Press "Enter" to skip to content

Scripting a Rubrik Recovery Plan using REST APIs & PowerShell

Joshua Stenhouse 7

Note: this post has been superseded by v2.0 of my Recovery Plan script:
https://virtuallysober.com/2018/01/24/testing-dr-scripting-a-rubrik-recovery-plan-v2-0/

Following hot on the heels of my first post on an “Introduction to Rubrik REST APIs using PowerShell & Swagger” I’d now like to show you how to easily automate the recovery and boot ordering of VMs as a Recovery Plan.

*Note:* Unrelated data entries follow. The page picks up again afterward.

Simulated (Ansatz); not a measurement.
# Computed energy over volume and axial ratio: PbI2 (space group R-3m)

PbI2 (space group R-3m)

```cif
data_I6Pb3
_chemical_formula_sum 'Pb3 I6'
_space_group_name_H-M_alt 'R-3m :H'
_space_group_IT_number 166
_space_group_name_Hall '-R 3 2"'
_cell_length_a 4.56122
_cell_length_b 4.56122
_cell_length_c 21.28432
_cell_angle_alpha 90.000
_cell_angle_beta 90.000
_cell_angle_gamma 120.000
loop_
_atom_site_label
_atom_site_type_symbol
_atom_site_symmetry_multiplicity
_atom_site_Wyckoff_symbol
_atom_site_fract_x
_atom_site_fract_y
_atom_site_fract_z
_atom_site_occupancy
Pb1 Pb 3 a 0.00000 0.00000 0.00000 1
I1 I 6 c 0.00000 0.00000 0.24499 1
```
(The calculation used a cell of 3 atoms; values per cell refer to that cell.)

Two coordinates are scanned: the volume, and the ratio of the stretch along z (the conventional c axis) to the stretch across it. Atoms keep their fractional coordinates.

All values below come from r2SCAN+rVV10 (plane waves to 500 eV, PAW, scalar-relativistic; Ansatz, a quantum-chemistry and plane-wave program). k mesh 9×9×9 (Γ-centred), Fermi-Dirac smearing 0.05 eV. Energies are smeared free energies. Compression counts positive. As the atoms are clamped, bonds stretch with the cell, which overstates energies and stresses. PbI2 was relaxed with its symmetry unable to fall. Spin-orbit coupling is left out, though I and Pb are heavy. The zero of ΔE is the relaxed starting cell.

In the Rubrik HTML5 interface, you can easily recover any VM in just a few clicks with the VMs running on a whopping 30,000 IOPS per brik (Rubrik appliance) giving you a sub 1 minute RTO. However, at scale, clicking on each VM to recover can become tedious, hard to manage and it will always require human interaction. This is where using PowerShell to interact with REST APIs is going to make your life easier by automating the entire process for anything from 1 to 10,000+ VMs. Use cases include:

  • Disaster recovery and failover testing of VMs replicated between Rubrik clusters
  • Recovery from production storage outages in a controlled manner
  • Bring multi-VM applications online in a working state with pre-configured time delays between VMs
  • Automatically create temporary dev/test VMs on any frequency required
  • Interactive user-driven recovery with warning prompts or fully automated end to end
  • Pre/post recovery scripting along with VM name customization

The 2 Rubrik operations we will be using in the script are “LiveMount” and “InstantRecover”. LiveMount should typically be used for testing the recovery of VMs which should not be attached to production port groups or have any networking at all. The primary use case of InstantRecover is to connect the recovered VMs direct to production port groups with the original VM (if still in the inventory) automatically powered off, deprecated and renamed by Rubrik. If you want InstantRecover without the existing VM being deprecated, you can use a LiveMount with the right combination of parameters to achieve this.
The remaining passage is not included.